'I felt so sorry for Vettel at Canada '19' – Emanuele Pirro on the inner conflicts of an F1 driver steward
Being a driver steward in Formula 1 is a thankless task really. Get a call right, and no one bats an eyelid. Get a call wrong, and you’re the Devil. But as former F1 racer Emanuele Pirro has revealed, race stewards are often forced to make decisions that would leave their inner F1 fan throwing things at the television.
Pirro was at the heart of the controversy at the 2019 Canadian Grand Prix when, as one of the stewards, it was up to him and his colleagues to hand race leader Sebastian Vettel a five-second time penalty that effectively gifted the victory to Lewis Hamilton. But according to Pirro, it was a decision that left him conflicted at the time.
“My sense of straightforwardness and honesty goes beyond the people I like and don’t like,” said Pirro, speaking on our podcast F1 Nation, “and this is helping me also to operate as a steward. Because I have sympathies, for instance, when we go back to Canada when we had to penalise Sebastian Vettel for what he did, five seconds: I wanted him to win so badly, because I felt so sorry for him, and I felt he deserved it. But my sense of responsibility is stronger than that.”
That race loss appeared to lead to a difficult run of form for Vettel, while the German was subsequently dropped by Ferrari before racing in 2020 had even got underway. And although ahead of the 2020 Portuguese Grand Prix, Vettel has scored just 17 points to team mate Charles Leclerc’s 63, Pirro was confident that a switch to new environs – with Vettel set to partner Lance Stroll at Aston Martin next year – could be enough to allow the four-time champion to return to his very best.

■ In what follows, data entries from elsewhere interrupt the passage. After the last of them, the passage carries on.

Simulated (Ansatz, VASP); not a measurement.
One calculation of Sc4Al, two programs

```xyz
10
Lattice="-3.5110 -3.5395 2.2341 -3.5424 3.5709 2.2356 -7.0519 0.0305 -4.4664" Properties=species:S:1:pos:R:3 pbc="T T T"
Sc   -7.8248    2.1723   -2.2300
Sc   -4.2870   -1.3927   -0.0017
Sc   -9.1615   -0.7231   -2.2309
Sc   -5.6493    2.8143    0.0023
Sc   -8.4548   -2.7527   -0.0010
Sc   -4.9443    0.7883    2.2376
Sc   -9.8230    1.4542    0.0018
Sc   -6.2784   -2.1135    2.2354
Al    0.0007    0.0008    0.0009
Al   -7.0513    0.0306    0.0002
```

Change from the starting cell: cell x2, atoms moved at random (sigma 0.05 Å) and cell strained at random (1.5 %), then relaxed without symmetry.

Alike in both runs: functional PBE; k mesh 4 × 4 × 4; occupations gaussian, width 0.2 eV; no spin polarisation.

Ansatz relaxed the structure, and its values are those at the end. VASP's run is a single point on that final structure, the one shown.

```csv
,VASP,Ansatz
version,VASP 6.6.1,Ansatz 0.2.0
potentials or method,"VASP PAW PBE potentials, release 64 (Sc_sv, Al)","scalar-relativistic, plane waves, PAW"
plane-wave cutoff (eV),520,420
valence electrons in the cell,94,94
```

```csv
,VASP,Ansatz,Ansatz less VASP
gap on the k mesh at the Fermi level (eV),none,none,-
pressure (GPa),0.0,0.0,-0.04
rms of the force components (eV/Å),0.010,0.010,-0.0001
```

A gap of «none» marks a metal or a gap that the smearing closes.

“I believe when you get involved in a [difficult] situation… you lose the ability to perform at the level you can perform,” said Pirro. “When you see, for instance, Sebastian Vettel who is really one of the greatest, and has done amazing races. He has won at least two of his championships at the last round, where the pressure was at its highest and recently, what he did doesn’t belong in his repertoire of what he can do. So to me, this is a sign of not really feeling comfortable.
“In any other sport, football, skiing, tennis, you can go through a period of not such good form, you don’t play very well, but people do not doubt about your ability, people do not think, ‘Oh, what you have achieved so far was thanks to good machinery.’ They just think, ‘Okay, you’re not going through a good period, let’s wait until you find good form again.’ It’s impossible to have a sportsman who is at the top all the time.
“Sometimes a driver looks very self-confident, he looks like his shoulders are broad, but in fact they aren’t, and often I’ve seen in many situations that it would be enough to put yourself or somebody else back in a comfort zone to [get them doing] the best he can do… But the magic thing, and the good thing, is that always when things change, you find again the ability to do what you can do, because you haven’t forgotten.”